Big Data, Small Governance: Why Federated Data Strategies Will Win

Firms have invested millions of dollars in centralized data infrastructure, but most of these investments result in bureaucracy, hindering growth, stifling innovation and increasing costs while doing little to solve the problem, says TABB's Larry Tabb.

The financial market industry doesn’t sell socks, computers or dishwashers. Instead, we sell the intangible: hope, dreams and fear.

Working as we do in an industry focused on the intangible, we quantify our goals, progress and risks with data – in fact, lots of it, surrounding ourselves at times with an overwhelming amount of data about our investments, positions, risks and opportunities.

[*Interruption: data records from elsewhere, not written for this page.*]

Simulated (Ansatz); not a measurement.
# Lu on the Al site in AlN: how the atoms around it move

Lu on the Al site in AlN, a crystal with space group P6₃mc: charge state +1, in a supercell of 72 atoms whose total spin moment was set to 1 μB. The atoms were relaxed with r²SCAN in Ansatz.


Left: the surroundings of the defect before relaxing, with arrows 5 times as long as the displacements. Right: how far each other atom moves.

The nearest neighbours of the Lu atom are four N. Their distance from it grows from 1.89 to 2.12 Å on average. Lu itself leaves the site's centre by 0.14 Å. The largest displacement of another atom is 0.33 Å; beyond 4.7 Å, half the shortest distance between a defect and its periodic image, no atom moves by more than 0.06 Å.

We also interrogate that data: How much can we make? What’s our downside? How much risk are we exposed to? What happens if we’re right? And, more important, what if we’re wrong?  

Because our world revolves around data, you would think that our data infrastructures are robust. But unfortunately, they’re not nearly as robust as you’d think, or for that matter, as regulators require.

Most firms -- from banks to brokers, investors, hedge funds and custodians -- have a rather difficult time managing their data. While those firms that invest in a single geography, asset class or product do have an easier time, firms investing across all three dimensions are lucky if they can even reconcile their assets, not to mention their counterparties, issuer risk and the market risk they’ve underwritten.

This is not just a technology challenge either. Because systems have been acquired, assembled and developed over time with varying technology and data architectures, it is an organizational challenge. 

Different businesses have different versions of the same data. A universal data truth would be nice but as companies’ legal infrastructures become more complex, new financial products continue to be developed and data architectures are squeezed into older technologies, this creates data discrepancies and inconsistencies that make it harder to aggregate, assimilate and normalize enterprise information.  

In our very complex, interconnected and fragile world, these complexities and the data they represent do matter.  But how can anyone at a senior level assess this inter-connectedness and inter-dependencies when an issuer underwrites securities composed of hundreds of loans originated by various subsidiaries that are guaranteed by third parties that obtain financing and insurance from the original issuer?

It’s safe to say that many Lehman Brothers counterparties had no idea of the extent of their exposure -- until it was too late.  Unfortunately, little has changed in the race for clean data since 2008 and Lehman’s fateful demise.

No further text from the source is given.